Say, for whatever reason, you ever get the urge to go out into your backyard, tear most of it up, and plant an assload of ornamental bushes, creeping English ivy, and mutant weed/plant hybrids. Maybe you enjoy gardening. Maybe you don't like mowing the lawn. Maybe you're trying to create a habitat for small to medium sized jungle creatures.
Whatever.
It may look nice for a little while. It may provide some much needed privacy around the perimeter of your yard. It'll look great when it snows and you want to take some pictures to send to the family. You may even look out your kitchen window from time to time and admire your handiwork, bless your green thumb, and wonder what your life was like before all those glorious green things made their way into your world.
The problem is, you will eventually want to move on. You'll put your house on the market and skedaddle, leaving your home and all its little bush-like friends sit vacant for a year or two. Maybe more. One day, a nice young couple will finally make an offer on the house, move in, and make it their own.
Too occupied with minor in-home details such as - oh, replacing the pipes and appliances, getting rid of the mildewed wallpaper, and tearing carpet that's about as comfortable to walk on as AstroTurf - they will completely ignore the landscaping. They'll spend winter snuggled inside painting and grouting and scrubbing and being in love, completely oblivious to condition of the Chicksaw and the Spirea.
And then, as it is known to do, Spring will come. One of the new occupants will notice a daffodil growing along the fence and call the other one out to see it. It is then, after a long cold winter indoors, that they will take a cursory and exacting look around the backyard.
And then they will almost shit their pants.
The rain and sun have turned what was once a smattering of plant life into a full blown jungle. Someone will say, "We should cut down that tree," and point to an eight foot growth spreading its leaves across the fence line. The other will respond, "I'm pretty sure that's a weed."
And they will be correct.
They will buy books and scour the internet and try to figure out exactly what is germinating and why. They will look for estimates from landscapers and immediately get heartburn once they realize how many months of their salary it is equivalent to. They will buy tools with funny names and ridiculously angled rotating blades. They will beg everyone they know to help them tame the beast before the county issues them a summons.
Why are there wild strawberries growing around the patio? How do I kill these mushrooms? Is this poison ivy? What the bugger is ground cherry? For the love of all that is holy, what just bit me?

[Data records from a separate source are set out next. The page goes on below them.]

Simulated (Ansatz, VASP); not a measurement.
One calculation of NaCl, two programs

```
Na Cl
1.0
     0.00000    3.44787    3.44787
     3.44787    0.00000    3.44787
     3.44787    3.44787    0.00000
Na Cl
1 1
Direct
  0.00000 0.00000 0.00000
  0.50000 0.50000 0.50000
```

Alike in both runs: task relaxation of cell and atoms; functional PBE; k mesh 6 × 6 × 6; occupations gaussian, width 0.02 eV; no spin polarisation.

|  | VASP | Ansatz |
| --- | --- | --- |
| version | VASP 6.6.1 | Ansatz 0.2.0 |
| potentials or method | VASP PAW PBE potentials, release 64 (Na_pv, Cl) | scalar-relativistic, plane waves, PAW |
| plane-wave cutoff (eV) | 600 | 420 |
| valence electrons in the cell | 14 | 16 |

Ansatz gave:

In the end, they will decide to scrap it all and start from scratch. The Crape Myrtles and the Lilac are manageable and by a stroke of luck, salvageable. The Sycamores and the Catalpa will stay, because it would cost something comparable to a new Kia to have them removed. Other that that, it's a weed/plant liquidation sale - Everything. Must. Go.
This is where the blood, sweat, and tears come in. Before or after long days in the office, the couple will pull, dig, cultivate, and weed. They will dodge gigantic spiders living under uprooted plants, scratch mosquito bites, and sweat so badly they can barely see. They will lose toenails, gain blisters, suffer through sunburn and dehydration. They will spend Sunday afternoons smelling like soil and salt as they strain to listen to the baseball game on the portable radio and simultaneously free the side of their home from ivy with roots as thick as as three fingers.
They will hope against hope that at some point their shovels will hit buried treasure, which they can then use to pay for that landscaper they talked to last Spring.
They will break saws. They will break skin. They will break the record of single day utterances of "fuckery" and "bullshit."
And then, eventually and quite suddenly, they will break the invisible spirit of the weeds. They will see changes for the first time in months. They'll see holes where stumps once were and grass where dirt once was. They will see their neighbor's house and pool and dog and wonder where it all came from. They will stand in front of a four foot pile of yard waste in awe, with goosebumps running electric down their arms because they will have discovered a new dynamic between themselves and their surroundings.
They have discovered progress.
Maybe not this year, but just possible the next one will be their year. The one where they can make lists of plants for the new butterfly garden and sketch plans for a new fence or fire pit. They'll be able to drink a beer outside on a hot summer night without getting snacked on by the resident mosquito population.
Until then, progress will have to suffice, and piles of god knows what, like the one pictured above, will have to serve as a reminder that the grass is always greener, literally, when it's not being suffocated by giant weeds.